Enjoy catch-up TV on your PC or tablet

Enjoy catch-up TV on your PC or tablet

Catch-up TV services mean that you can stream or, in some cases, download episodes you’ve missed and watch them at your leisure.

Depending on the service, some shows are available for seven days after broadcast, while others can be seen up to a month later. There are some apps that even provide gems from the past, all free of charge. In this guide we’ll look at the main services, looking at how you can access them from your laptop or Android device wherever you are. Happy watching.

1. BBC iPlayer
The BBC’s iPlayer allows you to catch up on the majority of its output, both TV and radio. Of course, you can just watch it through your web browser, but the desktop app allows you to download programmes to watch offline for up to 30 days. Head to the iPlayer website and click BBC iPlayer Downloads for Windows and follow the set-up wizard.

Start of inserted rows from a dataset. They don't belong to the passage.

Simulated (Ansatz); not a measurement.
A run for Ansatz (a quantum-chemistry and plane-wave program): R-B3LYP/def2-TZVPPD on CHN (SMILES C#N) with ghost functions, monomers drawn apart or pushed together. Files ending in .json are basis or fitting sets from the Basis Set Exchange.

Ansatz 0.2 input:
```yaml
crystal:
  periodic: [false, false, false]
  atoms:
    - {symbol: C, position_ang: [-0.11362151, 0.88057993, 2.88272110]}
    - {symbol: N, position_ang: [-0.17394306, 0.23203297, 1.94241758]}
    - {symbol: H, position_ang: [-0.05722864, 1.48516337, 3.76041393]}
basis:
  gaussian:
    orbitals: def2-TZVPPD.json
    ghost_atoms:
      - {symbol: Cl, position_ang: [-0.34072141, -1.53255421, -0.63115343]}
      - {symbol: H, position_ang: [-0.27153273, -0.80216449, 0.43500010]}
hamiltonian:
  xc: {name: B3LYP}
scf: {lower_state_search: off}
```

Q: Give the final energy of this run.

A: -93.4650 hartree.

Once the app is installed, head back to the iPlayer website and search for your favourite shows. You can also find programmes by scrolling down and clicking on the various categories such as ‘Entertainment’ or ‘Comedy’ or simply entering the name of a series or actor in the search bar. When you’ve found an episode you fancy, click it and select Download. It will now download to your computer for you to watch whenever you want, even when you’re not connected to the internet. Just remember, it will disappear after 30 days.


2. ITV Player
Of course, it’s not just the British Broadcasting Corporation that allows you to catch up on its schedule. The ITV player service doesn’t have its own dedicated app, but it does allow you to watch online. Head to the website and search by hitting the By Day, A-Z or Categories buttons. You’ll also find a large selection of ITV’s back-catalogue available to view.

When you’ve found an episode, hit Watch. The website will then ask you if it’s OK to track your physical location. This is so ITV can confirm that the material you want to watch is available to view in your area. If you’re happy for them to continue, either click Allow Once or Always Allow. You can also enter your postcode to allow the website to identity where you’re located.

There will be one more check if you’ve selected something that was originally broadcast post-watershed. The website will display a window in which you declare that you are over 18. If this is the case, tick the ‘I am over 18 years of age’ box and click Allow restricted content. If you have children and want to restrict what they can watch, you can also add a PIN code during this step that will have to be entered every time restricted content is selected.


3. 4OD and Demand Five
The other main terrestrial channels offer similar services. 4OD is an advertiser-funded service that lets you catch up on the month’s TV plus much of the broadcaster’s 30-year history. Either watch in a window or click the full-screen button in the right-hand corner to get that widescreen experience. Plus, if you want to watch shows offline you can opt for the dedicated Windows 8 app.

Demand 5 gives you the chance to catch up with shows from the Five group of channels, with episodes usually available for seven days. There’s no sign-up process – just find your shows and hit play. Again a Windows 8 app is available, although access to Wi-Fi is recommended for the best experience.


4. Subscription services
Many subscription services also provide options to catch-up on your PC. Virgin TV Anywhere allows subscribers to watch live TV from its channels and explore many of the last week’s schedules. Search by channel, genre or name to find what you want to see and click watch. You’ll then be prompted to sign into your My Virgin Account to access the programmes.

Sky Go works in a similar way, using your Sky ID to log in, while BT Broadband subscribers can access BT Sport via sport.bt.com.


5. Android Apps
Most of these services also support dedicated apps on your Android tablet, available for free via GooglePlay. Some apps, such as BBC iPlayer   and ITV Player, even support downloads so that you can save programmes to watch when you’re not near a Wi-Fi hub, ideal for travelling on the train, for instance.

There are also streaming apps for subscription services such as Sky Go and BT Sport , although again you will need your account IDs handy to access the programming.


6. TVCatchup
Sometimes you might actually be sitting down when a programme is broadcast live. If you want to avoid having to switch from one catch-up service to another head to tvcatchup.com. From here you can watch live streams of over 50 free-to-view channels, just like normal telly. You can also download a dedicated Android app to watch on your mobile devices as long as you have Wi-Fi or 3G to hand.